Runkel Apple History
In 1940 Walter E. Runkel discovered an apple seedling of unknown parentage in his Lincoln Park, Michigan backyard. His daily habit of eating various fruits while walking and discarding pits or cores to the ground, resulted in this chance seedling.
Walter transplanted this tree in 1950 to Southfield, Michigan. The tree began to bear in 1960 and by 1965 was consistently yielding late ripening, bright red apples that were hard, juicy, and sweet. Not only were the apples excellent for fresh eating but for baking as well. Walter began testing their keeping quality and found that the apples could be kept 180 days in refrigerated storage without shriveling. Impressed by both the distinct rich, sweet taste and post harvest longevity of the fruit, he began to realize the apple's commercial possibilities.
In 1967 Walter's job as an electronic engineer at Detroit's WWJ-TV station provided him the opportunity to have his apples examined by two agricultural experts appearing on a local farm show. They agreed that the apple was indeed unique and was worth naming.
Walter decided to patent his discovery in 1968 and proceeded to attach grafts onto all existing apple and flowering crab trees on his property. He began to study apple rootstocks, joined the Dwarf Fruit Tree Association, and started to plant dwarf trees. He propagated the seedling tree from 1968 - 1972 using various dwarfing and semi-dwarfing rootstocks.
On February 20, 1973, Plant Patent #3308 was granted to Walter E. Runkel and the common name Runkel was registered by him with the American Association of Nurserymen. From 1972 - 1989 Runkel apple trees were propagated by Walter and daughter, Joan, in Southfield and Fowlerville, Michigan.

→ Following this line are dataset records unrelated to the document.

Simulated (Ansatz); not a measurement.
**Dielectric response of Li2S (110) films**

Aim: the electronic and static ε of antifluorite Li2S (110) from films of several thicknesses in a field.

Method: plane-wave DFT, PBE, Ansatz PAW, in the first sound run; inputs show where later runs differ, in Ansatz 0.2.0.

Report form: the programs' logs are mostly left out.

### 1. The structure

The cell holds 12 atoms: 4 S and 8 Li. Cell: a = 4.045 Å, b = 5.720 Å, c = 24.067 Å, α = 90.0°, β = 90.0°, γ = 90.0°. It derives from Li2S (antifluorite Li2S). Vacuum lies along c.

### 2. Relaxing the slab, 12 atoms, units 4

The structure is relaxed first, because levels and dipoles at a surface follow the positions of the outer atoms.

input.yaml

The original Runkel, derived as a seedling, is a vigorous, round-topped, upright semi-dwarf tree of annual bearing habit. Its fruit is well distributed in the canopy and born on short spurs. Fruit of Runkel are symmetrical; regular; round-oblate to round conic with calyx end crowned by five small but distinct points.
The fruit has a noticeable aroma with yellowish, cream-colored mildly sub-acid flesh that is both hard and juicy. The red skin is thin, tender, smooth, bright, and waxen.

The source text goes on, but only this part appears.